Essay by Luke Foster
“It’s all a question of imagination. Our responsibility begins with the power to imagine.” Haruki Murakami / Kafka on the Shore
Over the past four months I have been watching Netflix movies almost every night and sometimes even two movies. However, I have also been doing late internet shopping for books. However, the only book I have read in this period is The Novelist as a Vocation by Haruki Murakami about how he constructs novels. I couldn’t put it down and read it in two days.
The books I have in a pile near my tv yet to be read or reread are Jack Kerouac’s On the Road, Patrick Whites Voss, Haruki Murakami’s 1Q84, Faith, Hope and Carnage, Nick Cave and Sean O’Hagan and several coffee table art books including one by Sean Cordeiro and Claire Healy and a Yoshitomo Nara one.
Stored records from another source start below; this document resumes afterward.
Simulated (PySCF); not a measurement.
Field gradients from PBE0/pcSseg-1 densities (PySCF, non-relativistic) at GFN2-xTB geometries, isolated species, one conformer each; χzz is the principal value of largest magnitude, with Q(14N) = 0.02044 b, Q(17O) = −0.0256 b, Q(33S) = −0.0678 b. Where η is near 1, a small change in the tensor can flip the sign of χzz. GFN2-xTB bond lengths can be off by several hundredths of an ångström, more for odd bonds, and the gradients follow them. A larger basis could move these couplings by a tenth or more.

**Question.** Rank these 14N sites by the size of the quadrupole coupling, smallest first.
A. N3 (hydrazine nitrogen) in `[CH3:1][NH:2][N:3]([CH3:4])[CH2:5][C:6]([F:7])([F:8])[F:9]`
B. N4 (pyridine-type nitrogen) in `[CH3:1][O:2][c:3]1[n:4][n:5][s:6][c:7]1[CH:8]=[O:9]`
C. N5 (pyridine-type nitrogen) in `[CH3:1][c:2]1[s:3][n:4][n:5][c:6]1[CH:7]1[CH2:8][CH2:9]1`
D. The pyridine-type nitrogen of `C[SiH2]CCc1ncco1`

I find my mind is too scattered to rest well and read books even after my Zen two-hour beach walks every morning. In my storage space I have hundreds of books and at least forty that I haven’t read yet, so I look forward to the day I have my own two-bedroom apartment to get all my books out of storage and read them all.
However, I find of an evening and afternoon if I am not drawing or writing then I love watching mainly dystopian science fiction movies on Net Flix or reruns of The Big Bang Theory TV show.
“Raj: I don’t like bugs, okay. They freak me out.
Sheldon: Interesting. You’re afraid of insects and women. Ladybugs must render you catatonic.”
The character Sheldon’s quote from the Big Bang Theory
I am kind of a nerd so I can relate the characters in the Big Bang Theory.
One of my favourite Sci-Fi movies is Bladerunner by Ridley Scott and the sequel to it.
“In science fiction, we’re always searching for new frontiers. We’re drawn to the unknown.” Ridley Scott
I think I am drawn to dystopian Sci Fi movies as they are imaginations of what may happen to the planet if we don’t begin to look after it and save the environment and reverse global warming.